A WebDAV request from client to server may contain multiple sub-requests that necessitate a long time frame to complete. The HTTP Status Code 102 indicates that the server has received and is processing the request, but that it does not have a final response yet.
This explicit status prevents the client from assuming that the request has timed out and thus that the request has been lost.
HTTP 102 Processing is an informational response that tells the client the server has received the full request and is actively working on it, but does not yet have a final response. It belongs to the 1xx class of HTTP status codes, which are all interim and informational in nature. The code was introduced in the WebDAV specification to handle complex, long-running operations.
A server returns 102 when a request is expected to take a significant amount of time to complete — for example, a WebDAV request that contains multiple sub-requests. Sending 102 reassures the client that the request is being processed rather than lost, preventing the client from assuming a timeout has occurred and abandoning the request prematurely.
HTTP 102 was defined in RFC 2518 but was removed from the revised WebDAV specification in RFC 4918. It is no longer part of current HTTP specifications, though it remains registered in the IANA HTTP Status Code Registry. Most modern servers and frameworks do not implement it, and you are unlikely to encounter it outside of legacy WebDAV environments.
HTTP 100 Continue is sent before the full request body is received, allowing the server to check request headers first — typically used when the client sends an Expect: 100-continue header. HTTP 102 Processing, by contrast, is sent only after the full request has been received, to signal that the server is still computing the response. Both are interim 1xx codes, but they serve different phases of the request cycle.
A client that receives a 102 response should continue waiting for the final response rather than treating the connection as timed out or failed. Clients that do not explicitly support 102 will simply ignore it, which is safe — the HTTP specification requires compliant clients to ignore unrecognized 1xx responses. No special error handling or retry logic is needed on the client side.

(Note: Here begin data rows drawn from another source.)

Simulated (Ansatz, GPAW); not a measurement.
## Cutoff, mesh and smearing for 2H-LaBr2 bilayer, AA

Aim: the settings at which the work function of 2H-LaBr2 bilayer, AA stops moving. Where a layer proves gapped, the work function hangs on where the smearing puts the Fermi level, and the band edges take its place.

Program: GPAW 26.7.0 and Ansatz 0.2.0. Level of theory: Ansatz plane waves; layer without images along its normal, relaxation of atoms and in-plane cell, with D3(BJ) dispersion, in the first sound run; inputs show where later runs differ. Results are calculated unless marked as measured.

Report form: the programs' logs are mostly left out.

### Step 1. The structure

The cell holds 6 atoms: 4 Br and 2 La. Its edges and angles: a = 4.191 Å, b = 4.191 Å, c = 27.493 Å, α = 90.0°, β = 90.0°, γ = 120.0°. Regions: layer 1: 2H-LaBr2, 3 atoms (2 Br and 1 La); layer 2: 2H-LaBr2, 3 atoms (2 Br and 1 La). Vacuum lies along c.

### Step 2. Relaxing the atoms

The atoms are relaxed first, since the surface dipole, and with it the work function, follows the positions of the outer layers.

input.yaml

A 102 response is not an error and does not require a fix. It is an informational signal that the server is still processing a long-running request. If you see it unexpectedly, check whether your server or a middleware layer is implementing WebDAV or a custom interim-response mechanism. Because 102 is deprecated from current specs, seeing it in a modern non-WebDAV context may indicate a misconfigured or legacy component worth investigating.